Delete all lines except



  • @Raymond-Lee-Fellers said:

    since every block of code begins and ends with the exact same code

    Well, in your example above this is NOT the case (the 2 cases don’t start out the same way, although they do end the same way). One could guess at what is missing, but you seem so sure it is all there. Unless I am just not seeing it somehow.



  • @Alan-Kilborn , well, if you fix smartquotes, assume nothing else was markdown-ed away, and ignore the initial <table align="center" style="width:95%;" border="0">, then both blocks start with <tr><td align='left' colspan=3><hr style='border: solid 1px black;'/> and end with </table></td></tr>.
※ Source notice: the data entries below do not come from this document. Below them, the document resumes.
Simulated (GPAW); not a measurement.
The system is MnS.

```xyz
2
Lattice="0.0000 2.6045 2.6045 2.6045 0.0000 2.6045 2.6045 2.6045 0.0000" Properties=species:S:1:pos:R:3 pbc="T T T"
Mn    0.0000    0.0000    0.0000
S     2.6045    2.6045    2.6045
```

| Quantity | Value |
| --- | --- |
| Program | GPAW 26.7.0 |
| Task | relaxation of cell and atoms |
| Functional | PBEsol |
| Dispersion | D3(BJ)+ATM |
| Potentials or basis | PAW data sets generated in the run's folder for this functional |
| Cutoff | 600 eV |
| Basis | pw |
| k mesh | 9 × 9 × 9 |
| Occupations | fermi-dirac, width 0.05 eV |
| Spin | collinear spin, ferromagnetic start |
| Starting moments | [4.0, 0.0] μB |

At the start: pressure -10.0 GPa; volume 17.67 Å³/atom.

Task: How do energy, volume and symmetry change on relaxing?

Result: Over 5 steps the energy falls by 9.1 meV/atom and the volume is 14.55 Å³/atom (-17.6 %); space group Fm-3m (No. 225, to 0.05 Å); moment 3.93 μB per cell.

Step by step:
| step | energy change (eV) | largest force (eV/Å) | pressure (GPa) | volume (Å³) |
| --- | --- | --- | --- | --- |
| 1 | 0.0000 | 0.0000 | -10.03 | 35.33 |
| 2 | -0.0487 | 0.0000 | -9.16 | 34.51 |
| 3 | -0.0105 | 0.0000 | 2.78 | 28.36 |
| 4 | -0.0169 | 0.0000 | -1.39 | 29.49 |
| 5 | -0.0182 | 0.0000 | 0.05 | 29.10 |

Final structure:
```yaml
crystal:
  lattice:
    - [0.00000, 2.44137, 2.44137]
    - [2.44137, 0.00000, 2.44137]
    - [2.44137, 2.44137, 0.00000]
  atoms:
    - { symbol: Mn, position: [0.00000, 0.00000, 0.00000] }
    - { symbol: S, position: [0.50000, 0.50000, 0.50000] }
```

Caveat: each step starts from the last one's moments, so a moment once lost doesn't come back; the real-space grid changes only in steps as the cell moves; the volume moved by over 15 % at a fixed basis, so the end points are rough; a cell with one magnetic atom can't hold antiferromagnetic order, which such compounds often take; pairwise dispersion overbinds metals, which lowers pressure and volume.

    I am just not good enough with finding long strings that don’t contain a specific subsequence to be able to come up with one that will work. But I see @guy038 is browsing this topic now, so I assume magic regex will soon be appearing…



  • Wait, when I say it that way, it was easier than I thought. Assuming the @ sign is sufficient to mark it as having an email, then the following should work to find and delete the ones without an email:

    • REGULAR EXPRESSION mode
    • FIND = (?s)<tr><td align='left' colspan=3><hr style='border: solid 1px black;'/>[^@]*?</table></td></tr>
    • REPLACE = `` (empty)

    If you need a longer string than just the @ to determine that it’s got an email, then I defer to Guy.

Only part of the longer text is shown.